Bitcoin: From 100M$ to 900$, James Wynn's new crash stuns the entire crypto market
Everything collapsed within a few hours. On the Hyperliquid platform, crypto trader James Wynn saw his account drop from 100 million dollars to just 900$, after short selling bitcoin with extreme leverage. Every transaction, every loss, every liquidation, was captured in real time and relayed by the on-chain tracker Lookonchain on X.

In brief
- Trader James Wynn was liquidated for the sixth time in two weeks on the Hyperliquid platform.
- His account, once valued at 100 million dollars, now contains only 900 dollars.
- He opened a short position with 40x leverage on Bitcoin during a bullish rally.
James Wynn loses almost everything after a Bitcoin liquidation
This Monday, April 6, 2026, trader James Wynn suffered his sixth forced liquidation within two weeks on the decentralized trading platform Hyperliquid.
According to on-chain data compiled by Arkham and relayed by the tracker Lookonchain on X, his balance dropped from 100 million dollars to less than 900$. An almost total wipeout, public, and verifiable by anyone on the blockchain.
His strategy? Short sell bitcoin with 40x leverage. In other words, a rise of only 2.5% in the price is enough to trigger his liquidation. In the current context, this is a particularly risky position.
Earlier this morning, bitcoin reached 69,350$, its highest of the week, driven by information suggesting a possible 45-day ceasefire between the United States and Iran, negotiated through Pakistan. Financial markets immediately reacted: the Nikkei rose, S&P 500 futures turned green, and bitcoin rose 3.5% on the day.

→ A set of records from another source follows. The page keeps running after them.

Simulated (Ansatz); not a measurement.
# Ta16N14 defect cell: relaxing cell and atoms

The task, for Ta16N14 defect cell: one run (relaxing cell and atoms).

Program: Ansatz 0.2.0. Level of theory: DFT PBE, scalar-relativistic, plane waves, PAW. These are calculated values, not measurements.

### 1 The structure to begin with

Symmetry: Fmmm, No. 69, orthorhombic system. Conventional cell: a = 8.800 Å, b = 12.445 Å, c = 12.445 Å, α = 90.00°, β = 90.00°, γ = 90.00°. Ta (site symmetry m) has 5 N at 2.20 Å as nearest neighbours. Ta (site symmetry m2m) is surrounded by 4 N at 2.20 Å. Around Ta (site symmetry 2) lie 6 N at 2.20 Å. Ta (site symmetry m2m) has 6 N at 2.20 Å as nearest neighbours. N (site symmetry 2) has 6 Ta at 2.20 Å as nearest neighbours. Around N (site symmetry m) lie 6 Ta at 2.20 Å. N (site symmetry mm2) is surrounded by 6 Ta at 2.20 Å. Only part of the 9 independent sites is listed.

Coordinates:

A “classic short squeeze,” according to Derek Lim of Caladan. More than 200 million dollars of short positions were liquidated in 24 hours across the entire crypto market, four times more than the long positions. Wynn was not the only one suffering, but he paid the most spectacular price.
From one billion dollars to 900$
James Wynn’s story fascinates as much as it frightens. In 2023, he detected the potential of $PEPE when its market cap was still under 600,000$, turning 7,600$ into 25 million dollars in profit.
In May 2025, he opened the largest public Bitcoin position in history: 1.26 billion dollars notional value, with 11,588 BTC and 40x leverage.
Then everything flipped. Between May and June 2025, he reportedly lost nearly 100 million dollars in one month. Liquidations piled up: 9 in a few days in July, 45 over two months, and then again and again up to this Monday. By the end of March 2026, his count already showed 194 historic liquidations.
The size of his positions melted away like snow in the sun. Billion-dollar trades shrank to stakes between 44,000$ and 190,000$, sometimes funded by follower donations. Because after his 2025 setbacks, Wynn did indeed ask for contributions on X, causing an uproar in the crypto community. A controversy that accelerated his fall from grace: from legendary trader to emblematic cautionary tale.
In short, James Wynn’s case holds up a mirror to extreme leveraged trading: the same tools that make fortunes destroy them, often with surgical brutality. In a market where bitcoin climbs amid geopolitics and massive short squeezes, betting against the trend with 40x leverage is less trading than gambling. History remembers Wynn’s victories. The blockchain records everything else.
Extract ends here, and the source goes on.